Finders Keepers, Theatre Review. Zoo, Edinburgh Festival 2016.

Liverpool Sound and Vision Rating * * * *

Cast: Jo Sargeant, Claire-Louise English.

When an abandoned baby comes into their lives, the daughter and father team that live inside the ruins of a junk yard are given a chance to nurture and care for something other than where life has treated them with disrespect and the cold shoulder of indifference by their fellow man.

The unexpected joy of the Edinburgh Fringe often comes along with the moral tale attached, the play that might not grab the attention from the rampant flyer-ing or the big name in which bums on the old seats are assured. However, much like a babe in arms gathering strength in an outpost on the furthest stages of the old town, is cared for by all who come across it, the smiles of content in its company, the satisfaction of knowing it has had concentration and thought poured into it; it is enough to know all this and believe that it will be successful.

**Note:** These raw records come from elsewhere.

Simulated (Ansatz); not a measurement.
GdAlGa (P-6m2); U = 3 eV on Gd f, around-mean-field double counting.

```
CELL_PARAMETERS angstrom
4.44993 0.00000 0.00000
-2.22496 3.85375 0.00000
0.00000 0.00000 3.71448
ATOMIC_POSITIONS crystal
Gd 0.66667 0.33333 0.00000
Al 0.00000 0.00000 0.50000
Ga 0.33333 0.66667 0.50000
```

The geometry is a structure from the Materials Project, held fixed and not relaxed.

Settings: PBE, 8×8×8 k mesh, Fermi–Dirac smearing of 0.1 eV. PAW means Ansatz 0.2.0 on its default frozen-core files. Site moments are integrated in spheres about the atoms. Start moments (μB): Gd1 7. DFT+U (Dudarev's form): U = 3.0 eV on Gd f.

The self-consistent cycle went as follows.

Hot Coals Theatre’s Finders Keepers is one such production on during the Edinburgh Fringe in which the early morning dust in the eyes will be firmly dislodged and left to fester on the streets under the careful watch of Arthur’s Seat, so shaken by the innate beauty that the show offers, the splendour in the ruff outer shell, that those that catch Jo Sargeant and Claire-Louise English as they rummage through fly encrusted porridge and the hording of paper, will be left in no doubt just what Edinburgh offers during its summer. A chance to be in the company of salvation, of being in a place where everything can be cared for and like an abandoned child, left in the hands of two seemingly dirty tramps eking out a living on the edge of an abyss, the play is the weapon that will capture the heart of those that look it in the eye.

Finders Keepers might mean an early start but it is one that is worth it, a play that breaks convention, that was devised for those with hearing issues but one in which the character of it is so well developed, it simply needs no words, except those of praise.